Python Forum

Full Version: how to process 12 million record
You're currently viewing a stripped down version of our content. View the full version with proper formatting.
I need to read 12 millions records from a SQL table to store in another database after pivoting it. It works, but its taking lot time, any idea to improve the performance would be a great help.

Here is the table details:

The table structure of 12 million records table goes like this
mysourcetable (f_name varchar(100), l_name varchar(100), grade varchar(10), year varchar(10), age int, dob datetime())
Ex:
john abc, 2nd, 2020, 7,00-00-0000
rj bca, 5th, 2020, 10,00-00-0000

Here is the structure to target table - where the all the 12 million records will be saved
mytargettable(column_name varchar(100), column_value varchar(100), field_type varchar(100))

Ex:
f_name, john
l_name, abc
grade, 2nd
year, 2010
age, 7,
dob,00-00-000

f_name, rj
l_name, bca
grade, 5th
year, 2010
age, 10
dob,00-00-000


Here is the sample python code

						for row in df.itertuples(index=True):
                            # Function to create an insert statement for each column in a row
                            #def create_insert_statements(row):
                            try:
                                counts += 1
                                # Iterate over each column in the row
                                for column, value in row._asdict().items():
                                    # Create the insert statement
                                    col_type = lookup_key(tbl_col_type, column)

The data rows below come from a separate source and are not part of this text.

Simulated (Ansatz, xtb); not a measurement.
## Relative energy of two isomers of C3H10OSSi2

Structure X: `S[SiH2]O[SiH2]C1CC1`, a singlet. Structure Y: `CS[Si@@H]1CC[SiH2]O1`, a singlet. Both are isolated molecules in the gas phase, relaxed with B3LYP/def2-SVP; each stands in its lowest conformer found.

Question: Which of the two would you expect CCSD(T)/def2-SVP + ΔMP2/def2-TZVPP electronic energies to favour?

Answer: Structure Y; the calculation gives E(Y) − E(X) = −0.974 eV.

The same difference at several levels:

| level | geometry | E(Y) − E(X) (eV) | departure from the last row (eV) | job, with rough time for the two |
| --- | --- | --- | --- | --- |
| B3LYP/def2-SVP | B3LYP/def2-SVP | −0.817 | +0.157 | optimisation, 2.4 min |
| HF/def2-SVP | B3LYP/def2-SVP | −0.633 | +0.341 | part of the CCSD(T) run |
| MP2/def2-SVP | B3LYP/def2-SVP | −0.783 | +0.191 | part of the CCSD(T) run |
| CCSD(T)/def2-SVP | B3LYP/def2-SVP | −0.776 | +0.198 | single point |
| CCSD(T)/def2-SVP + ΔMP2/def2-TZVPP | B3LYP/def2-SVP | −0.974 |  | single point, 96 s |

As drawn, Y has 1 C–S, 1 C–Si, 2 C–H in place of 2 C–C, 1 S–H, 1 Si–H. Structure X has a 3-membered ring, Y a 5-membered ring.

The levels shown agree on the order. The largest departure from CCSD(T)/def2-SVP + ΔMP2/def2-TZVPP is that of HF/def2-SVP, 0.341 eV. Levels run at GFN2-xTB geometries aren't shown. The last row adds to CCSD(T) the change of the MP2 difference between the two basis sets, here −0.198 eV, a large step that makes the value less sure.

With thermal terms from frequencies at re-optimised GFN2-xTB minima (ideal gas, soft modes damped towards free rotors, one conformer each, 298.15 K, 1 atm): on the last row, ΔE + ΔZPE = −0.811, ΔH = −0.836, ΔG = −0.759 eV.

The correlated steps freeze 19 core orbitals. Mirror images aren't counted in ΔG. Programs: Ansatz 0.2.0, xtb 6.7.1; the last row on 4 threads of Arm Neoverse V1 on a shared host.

                                    statement = f"""INSERT INTO [mytargettable] ([Column_Name], [Column_Value], [Dictionary_Id]) 
                                        VALUES ('{column}', '{value}',{col_type}) \r\n """
                                    
                                    cursor.execute(statement)
                                    cursor.commit()
                        
                            except Exception as e:
                                print(f"Error inserting data ': {e}")
Looking forward to get some help to improve to performance.
(Jul-30-2024, 09:56 PM)pymach Wrote: [ -> ]I need to read 12 millions records from a SQL table to store in another database after pivoting it. It works, but its taking lot time, any idea to improve the performance would be a great help.

Looking forward to get some help to improve to performance.

If your data matches the table you are trying to update, look into the executemany method: ExecuteMany
why not just dump the entire table? select * from tablename
You can also use pandas to do this
Read a table
Select subset of dataframe
Create new table
If it should be a copy, then use the right tools. For MySQL/MariaDB mysqldump is used to export your data as plain text. Later the mysql command can be used to put the dumped data into the other database. Also the tables are created from the dump.
Or get handy sized chunks by using LIMIT:

From MySQL docs:

Quote:[LIMIT {[offset,] row_count | row_count OFFSET offset}]

From stackoverflow:

Quote:SELECT * FROM table limit 100` -- get 1st 100 records
SELECT * FROM table limit 100, 200` -- get 200 records beginning with row 101

Put that in a generator somehow, you will never overtax your computer memory.